Dignity Sculpture
The culture of our area has been shaped by art. Rapid City is probably best known for its proximity to Mount Rushmore, where the faces of four presidents are carved into the mountain. Not far away is the Crazy Horse carving, a giant, three-dimensional carving of an entire mountain. Our city is filled with public art, with sculptures on many downtown street corners, and numerous other public works of art. The church has a long history of being a patron of the arts. Many classical works of music, painting, sculpture, theatre and other arts have religious themes. Art is known to inspire and to lead people to thinking of topics and issues that are beyond themselves.

On our recent vacation, we stopped going and coming to spend time with a new public sculpture that is located on the bluffs of the Missouri River near Chamberlain. Titled “Dignity” the metal sculpture by South Dakota Artist Laureate Dale Lamphere, stands 50 feet tall and depicts a Lakota woman with a Star Quilt billowing behind her.

As is true with all art, it takes time to take it all in.

Before going farther, it is important to note that South Dakota’s newest landmark had its origins in the deep generosity of Norm and Enable McKie. They commissioned the sculpture as a gift to the people of South Dakota. Working with landscape architect Patrick Wyss the dream is to develop a park for South Dakotans and our visitors to use for years to come. The artists’s statement describes some of the goals of the piece:

“Dignity represents the courage, perseverance and wisdom of the Lakota and Dakota culture in South Dakota. My hope is that the sculpture might serve as a symbol of respect and promise for the future.”
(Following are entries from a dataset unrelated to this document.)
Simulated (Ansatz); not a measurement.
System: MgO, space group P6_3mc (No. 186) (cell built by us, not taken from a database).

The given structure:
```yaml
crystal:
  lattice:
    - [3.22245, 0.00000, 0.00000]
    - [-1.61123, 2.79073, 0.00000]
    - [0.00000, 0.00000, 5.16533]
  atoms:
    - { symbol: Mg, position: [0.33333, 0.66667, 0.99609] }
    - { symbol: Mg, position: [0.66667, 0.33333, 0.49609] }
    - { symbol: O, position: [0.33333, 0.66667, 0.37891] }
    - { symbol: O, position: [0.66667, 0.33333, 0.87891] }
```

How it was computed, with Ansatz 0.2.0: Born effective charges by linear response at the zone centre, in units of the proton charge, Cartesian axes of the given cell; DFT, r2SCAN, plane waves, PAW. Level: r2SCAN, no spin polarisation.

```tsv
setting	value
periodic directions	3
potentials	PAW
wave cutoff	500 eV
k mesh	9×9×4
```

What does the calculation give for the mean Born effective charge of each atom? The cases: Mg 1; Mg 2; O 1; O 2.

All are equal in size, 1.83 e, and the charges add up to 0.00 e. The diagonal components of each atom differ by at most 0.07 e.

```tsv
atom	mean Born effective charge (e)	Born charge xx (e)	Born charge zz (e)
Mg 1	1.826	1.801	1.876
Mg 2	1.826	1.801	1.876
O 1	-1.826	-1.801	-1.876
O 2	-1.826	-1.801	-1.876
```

In a way, it has been interesting to have waited over a month from the dedication celebration to make our first visit. We have heard lots of comment and conversation from friends and acquaintances about the sculpture before seeing it with our own eyes.

The comments didn’t fully prepare us for the experience of looking at the remarkable piece of art. People have spoken of size and scale. They have mentioned the star quilt with its colors. They have reported on how it changes with the light of different times of day. They have commented on the LED lights that add to its nighttime appearance. But not many have spoken to me about the beauty of the sculpture. The face and features of the woman are impressive and, simply, beautiful. I hadn’t expected to be so taken with that aspect.

There will, of course, be critics. Some ask why she is facing the direction that she faces - just a little bit south of East. I suspect that on the average blustery day, standing atop those bluffs, I might face exactly the same direction, turning my back to the wind. The sculpture, however depicts a star quilt billowing away from the woman, as if the wind were blowing almost exactly the opposite direction of the prevailing. No worries, this is South Dakota. There will be days when the wind will shift to the southeast and line up with the sculpture. Some say that she is facing the sunrise, which is appropriate for a sculpture dedicated to the future of the state and its people. I’ve heard that she has turned her back on the town of Chamberlain. The bottom line is that a three-dimensional sculpture of a woman has to face some direction. As it is, it makes a wonderful impression from the parking lot and park area in which it is situated. Because there is also an older structure that is reminiscent of a Lakota tipi in the area which is of a smaller scale, it makes sense for the new sculpture to be a ways from that tipi so when they are viewed together one doesn’t dominate the other.

As to the cultural appropriateness of the sculpture, I am not qualified to comment and will wait to hear from others about their opinions. What I do know is that Lakota and Dakota culture is not a fixed entity forever frozen in time. It changes and evolves. The tradition of star quilts, which we see in all kinds of celebrations from honoring ceremonies to funerals, is something that came after reservation times. Quilting wasn’t an indigenous art, but rather one that has its roots in Europe. In contemporary Lakota culture, however, the quilts carry deep meaning and have been fully incorporated into the lives of the people. The woman depicted in the sculpture is wearing traditional dress - something seen only at pow wows and special ceremonies these days, but somehow it seems to fit very well to combine the traditional dress with the quilt. A historian would have trouble placing the sculpture in a particular moment of time, but perhaps its value to present and future generations is its ability to span time and not be connected to a particular date and place. It does have a transcendent quality. After all it is ten times as big as a living human person. From most angles of viewing one is looking up at the face of the woman.

For now, I feel a sense of gratitude to the generosity of the McKie family and a sense of appreciation for the vision of Dale Lamphere. Dignity is an incredible and memorable piece of outdoor art that will be a part of the story of our state for generations to come. I hope that we, who live and work in this place can aspire to some of the courage, perseverance and wisdom that it depicts. Perhaps the sculpture is just the inspiration we need.

Art enables us to express ideas and concepts that are beyond words and art such as this sculpture, designed to last for long periods of time, can have different meanings to different viewers. I know that I will be asking others what they think of the sculpture for years to come and listening with joy to their responses.